One problem may be fat in the area. Adipose tissue covering the pecs blurs or negates any detail. You need to be fairly lean to see the chest-muscle division, or cleavage, from top to bottom.


Q: I’m trying to get a crisp division between my pecs. I want to be able to see my inner-chest muscles from the lower part up to the collarbone. I do lots of cable crossovers, and I really squeeze at the bottom of each rep, but I’m only seeing my lower chest.  Any suggestions?

A: One problem may be fat in the area. Adipose tissue covering the pecs blurs or negates any detail. You need to be fairly lean to see the chest-muscle division, or cleavage, from top to bottom.

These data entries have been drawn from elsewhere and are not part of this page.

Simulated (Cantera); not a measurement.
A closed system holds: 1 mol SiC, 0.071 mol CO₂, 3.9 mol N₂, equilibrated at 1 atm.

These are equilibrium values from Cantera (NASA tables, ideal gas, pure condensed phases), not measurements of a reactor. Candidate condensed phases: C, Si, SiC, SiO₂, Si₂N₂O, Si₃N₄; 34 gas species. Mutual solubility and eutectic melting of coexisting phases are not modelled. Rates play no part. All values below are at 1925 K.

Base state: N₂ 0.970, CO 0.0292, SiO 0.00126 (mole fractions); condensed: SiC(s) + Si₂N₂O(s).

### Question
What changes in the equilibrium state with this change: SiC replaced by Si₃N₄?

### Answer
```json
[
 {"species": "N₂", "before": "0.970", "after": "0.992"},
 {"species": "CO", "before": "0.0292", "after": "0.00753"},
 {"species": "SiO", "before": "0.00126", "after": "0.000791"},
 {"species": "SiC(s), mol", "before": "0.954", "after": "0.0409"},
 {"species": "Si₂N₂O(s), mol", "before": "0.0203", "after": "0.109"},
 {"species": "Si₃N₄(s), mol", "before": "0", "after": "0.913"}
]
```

If you’re fairly lean and simply lack development, cable crossovers aren’t the best exercise. A move that stretches your pecs against resistance, like dumbbell flyes or cable flyes, will provide more stress down the center—but on either you need to focus on the stretch, not the contraction. Don’t try to exaggerate the stretch, however, or you could injure your shoulder joints. 

End-of-set X-Rep partials in the part of the stroke where you feel a distinct pull on the pecs can help too—on those two exercises and even on bench presses. Respected muscle-science researcher Jacob Wilson verifies that: “Partial-range reps in the lower range of a muscle can actually add sarcomeres to a muscle fiber, which would fill out the area of a muscle where it is inserted.”

The inner pec consists of the insertion points of the pectoralis major, so you see how short-stroke X Reps in the stretch or semistretch position can add to development there. I believe that’s especially true on stretch-position exercises, like flyes for the pecs. It has to do with the stress and pull on the muscle at the insertion point. Even on a big, midrange exercise like squats, though, if you stop your reps above parallel, you don’t get a lot of stretch in the quads, and you can end up with turnip thighs—that is, not a lot of development down near the knee, where the muscles insert.

So elongating the target muscle against resistance is important on most exercises. That’s why the answer for your particular problem is dumbbell flyes or cable flyes, done with a variety of stretch-amplifying techniques, like X Reps at the stretch point at the end of a set; Double-X Overload, which is an X-Rep partial in the bottom (stretch) position after each full rep; StatS, a static hold in the stretch position for 30 to 60 seconds (slight pulses are recommended). 

Cable crossovers can give you pretty good occlusion, or blood-flow blockage, if you don’t let the handles move up past shoulder height—that’s where you can lose tension on the pecs; however, because of the angle of pull, they’re not very good at pec stretch. Dumbbell flyes are your best bet, with specific stretch-to-etch tactics like X Reps, DXO and StatS.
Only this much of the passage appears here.